OCC outlines plan for referring regulatory offenses to DOJ

Öffice of the Comptroller of the Currency - OCC
Al Drago/Bloomberg

The Office of the Comptroller of the Currency this week issued a notice announcing it will comply with a recent executive order aimed at curbing overcriminalization in federal regulations.

OCC's guidance, published Friday in the Federal Register, reminds staff to carefully consider criminal referrals and give the financial industry some very clear guidelines for where offenses will meet criminal thresholds. In a release, the agency also described a general policy for how its staff should weigh referrals to the Department of Justice, "subject to appropriate exceptions and to the extent consistent with law." 

The OCC guidance puts emphasis on staff discretion and the actual or potential harm caused by the alleged offense in question when considering criminal regulatory referrals. Staff should consider the financial upside for the alleged offender and whether the person had industry-specific knowledge or licensure, as well as the alleged offender's knowledge of the regulations at issue, or "lack thereof." 

Staff are also instructed to weigh whether the person likely understood their conduct was illegal — adding a subjective awareness test to staff decision-making. The agency frames this as general policy guidance rather than a legally binding standard, but it reflects a broader move to tailor enforcement to intent, impact and context.

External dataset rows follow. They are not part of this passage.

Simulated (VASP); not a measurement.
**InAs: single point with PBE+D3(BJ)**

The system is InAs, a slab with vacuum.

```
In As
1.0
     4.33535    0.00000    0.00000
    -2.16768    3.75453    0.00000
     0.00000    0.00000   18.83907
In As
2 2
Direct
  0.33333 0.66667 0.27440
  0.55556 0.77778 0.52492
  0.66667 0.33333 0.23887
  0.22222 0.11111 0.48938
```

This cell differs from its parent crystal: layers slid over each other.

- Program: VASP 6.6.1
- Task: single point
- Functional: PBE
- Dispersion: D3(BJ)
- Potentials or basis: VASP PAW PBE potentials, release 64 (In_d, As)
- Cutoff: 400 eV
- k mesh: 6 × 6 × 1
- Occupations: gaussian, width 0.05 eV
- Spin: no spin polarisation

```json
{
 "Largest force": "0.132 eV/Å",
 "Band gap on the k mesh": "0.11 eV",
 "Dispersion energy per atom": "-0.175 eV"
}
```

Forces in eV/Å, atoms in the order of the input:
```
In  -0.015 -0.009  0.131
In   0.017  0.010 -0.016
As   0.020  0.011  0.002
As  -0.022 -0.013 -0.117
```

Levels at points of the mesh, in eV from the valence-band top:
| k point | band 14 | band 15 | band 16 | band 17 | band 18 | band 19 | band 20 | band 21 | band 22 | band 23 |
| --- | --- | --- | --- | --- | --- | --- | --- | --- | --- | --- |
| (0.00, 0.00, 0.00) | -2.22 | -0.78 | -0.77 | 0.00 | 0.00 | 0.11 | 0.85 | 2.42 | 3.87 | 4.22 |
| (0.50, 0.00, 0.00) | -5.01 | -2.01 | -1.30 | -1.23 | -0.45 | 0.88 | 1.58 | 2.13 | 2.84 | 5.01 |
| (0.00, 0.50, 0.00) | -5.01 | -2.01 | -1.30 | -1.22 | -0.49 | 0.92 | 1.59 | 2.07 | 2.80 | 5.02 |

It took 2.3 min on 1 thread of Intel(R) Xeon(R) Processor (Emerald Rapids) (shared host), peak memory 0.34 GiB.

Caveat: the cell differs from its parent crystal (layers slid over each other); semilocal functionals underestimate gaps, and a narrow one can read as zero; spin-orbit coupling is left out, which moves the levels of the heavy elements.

The president issued an executive order on May 9 entitled "Fighting Overcriminalization in Federal Regulations," requiring agencies to review their processes for criminal referrals of regulatory offenses. The OCC said that as part of its compliance with the order, it will also produce a report in consultation with the Attorney General Pam Bondi by May 9, 2026, listing all criminal regulatory offenses it can enforce, including their penalty ranges and required mental state standards applicable to each regulatory offense.

Regulators have historically referred regulatory offenses to the Department of Justice only rarely, and regulators and law enforcement were criticized in some quarters for not pursuing more criminal penalties in the wake of the Global Financial Crisis more than a decade ago.

When Biden-appointed Attorney General Merrick Garland announced a historic $3 billion settlement with TD Bank last year, the Biden-DOJ did not impose any criminal charges against executives despite overseeing a years long money-laundering conspiracy. While prosecutors said they charged more than two dozen individuals, including two bank insiders who accepted bribes, none of the bank's supervisors or executives were named in the October actions.

Experts say the reluctance to charge bank executives individually stems from the complexity of proving personal intent in a diffuse decision-making environment, the legal strategy of focusing on corporate fines and the institutional size that provides a shield of protection.

Decisions by big banks like TD are made through layers of bureaucracy, which fragments accountability and makes it hard to pin criminal charges on any one person. Prosecutors must show that a specific executive not only knew about illegal conduct but intended to commit or allow it — something that can be challenging when responsibilities are dispersed and records don't necessarily include statements of intent. Larger banks also have more resources available to fight or negotiate any criminal compliance obstacles, leading prosecutors to settle for corporate fines and compliance reforms rather than pursue lengthy, high-risk trials.